Is it possible to use fold in Rust if the accumulator is neither copy type nor mutable

Question

I am trying to make a fold work and encountered with lifetime issues. Here is the simplified version of my code:

struct A {
  v: i32,
}
let v = vec![A { v: 1 }, A { v: 2 }, A { v: 3 }];
let max = v.iter().fold(None, |res: Option<A>, &item| { match res {
    Some(a) => if a.v >= item.v { Some(a) } else { Some(item) },
    None => Some(item)
}});

This results in error[E0507]: cannot move out of borrowed content.

If I change the closure to |res: Option<A>, ref item| ... as adviced by the previous error, I get a type mismatch at Some(item) and solving that dereference gets back to the original error.

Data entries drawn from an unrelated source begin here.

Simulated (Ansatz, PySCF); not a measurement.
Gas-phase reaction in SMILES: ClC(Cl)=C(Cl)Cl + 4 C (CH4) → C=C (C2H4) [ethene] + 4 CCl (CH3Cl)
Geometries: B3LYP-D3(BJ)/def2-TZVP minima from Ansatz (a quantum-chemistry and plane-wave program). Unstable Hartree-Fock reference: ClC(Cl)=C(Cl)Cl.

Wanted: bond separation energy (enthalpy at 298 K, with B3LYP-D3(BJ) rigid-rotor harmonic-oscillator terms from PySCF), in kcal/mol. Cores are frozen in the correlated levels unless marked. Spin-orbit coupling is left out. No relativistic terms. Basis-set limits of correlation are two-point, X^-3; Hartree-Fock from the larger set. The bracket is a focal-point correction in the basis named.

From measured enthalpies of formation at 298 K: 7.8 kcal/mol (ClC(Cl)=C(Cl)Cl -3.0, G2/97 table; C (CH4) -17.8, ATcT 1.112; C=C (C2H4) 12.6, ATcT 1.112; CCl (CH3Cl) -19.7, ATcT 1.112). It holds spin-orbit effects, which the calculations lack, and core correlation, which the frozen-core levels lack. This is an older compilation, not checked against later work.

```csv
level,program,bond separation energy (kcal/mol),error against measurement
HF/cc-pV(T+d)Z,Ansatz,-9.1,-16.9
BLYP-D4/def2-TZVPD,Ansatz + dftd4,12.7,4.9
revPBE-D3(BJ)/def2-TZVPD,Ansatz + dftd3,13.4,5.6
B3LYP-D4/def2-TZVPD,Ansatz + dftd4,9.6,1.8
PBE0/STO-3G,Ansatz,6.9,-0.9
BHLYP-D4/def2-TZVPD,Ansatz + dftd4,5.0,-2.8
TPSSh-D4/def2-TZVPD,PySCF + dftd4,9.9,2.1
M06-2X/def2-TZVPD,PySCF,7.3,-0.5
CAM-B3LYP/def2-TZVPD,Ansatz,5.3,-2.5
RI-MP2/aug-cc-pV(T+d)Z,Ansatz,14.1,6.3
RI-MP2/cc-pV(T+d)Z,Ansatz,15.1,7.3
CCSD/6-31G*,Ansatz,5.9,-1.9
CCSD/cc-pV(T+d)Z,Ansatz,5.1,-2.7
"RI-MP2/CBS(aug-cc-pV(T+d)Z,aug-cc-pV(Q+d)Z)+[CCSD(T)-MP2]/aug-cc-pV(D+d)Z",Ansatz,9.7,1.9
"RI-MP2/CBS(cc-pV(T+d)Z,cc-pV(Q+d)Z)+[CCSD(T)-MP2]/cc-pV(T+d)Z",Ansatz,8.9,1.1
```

I tried to have a reference in the option but then I get lifetime issues:

error[E0495]: cannot infer an appropriate lifetime due to conflicting requirements
 --> <anon>:6:67
  |
6 |   let maxV = v.iter().fold(None, |res: Option<&A>, &item| { match res {
  |                                                                   ^^^
  |
note: first, the lifetime cannot outlive the anonymous lifetime #1 defined on the body at 6:58...
 --> <anon>:6:59
  |
6 |     let maxV = v.iter().fold(None, |res: Option<&A>, &item| { match res {
  |  ___________________________________________________________^ starting here...
7 | |       Some(a) => if a.v >= item.v { Some(a) } else { Some(&item) },
8 | |       None => Some(&item)
9 | |   }});
  | |____^ ...ending here
note: ...so that types are compatible (expected std::option::Option<&main::A>, found std::option::Option<&main::A>)
 --> <anon>:6:67
  |
6 |   let maxV = v.iter().fold(None, |res: Option<&A>, &item| { match res {
  |                                                                   ^^^
note: but, the lifetime must be valid for the method call at 6:13...
 --> <anon>:6:14
  |
6 |     let maxV = v.iter().fold(None, |res: Option<&A>, &item| { match res {
  |  ______________^ starting here...
7 | |       Some(a) => if a.v >= item.v { Some(a) } else { Some(&item) },
8 | |       None => Some(&item)
9 | |   }});
  | |_____^ ...ending here
note: ...so that argument is valid for the call
 --> <anon>:6:28
  |
6 |   let maxV = v.iter().fold(None, |res: Option<&A>, &item| { match res {
  |                            ^^^^

The first version works if I make A a copy type by adding #[derive (Copy, Clone)] but that is not always an option.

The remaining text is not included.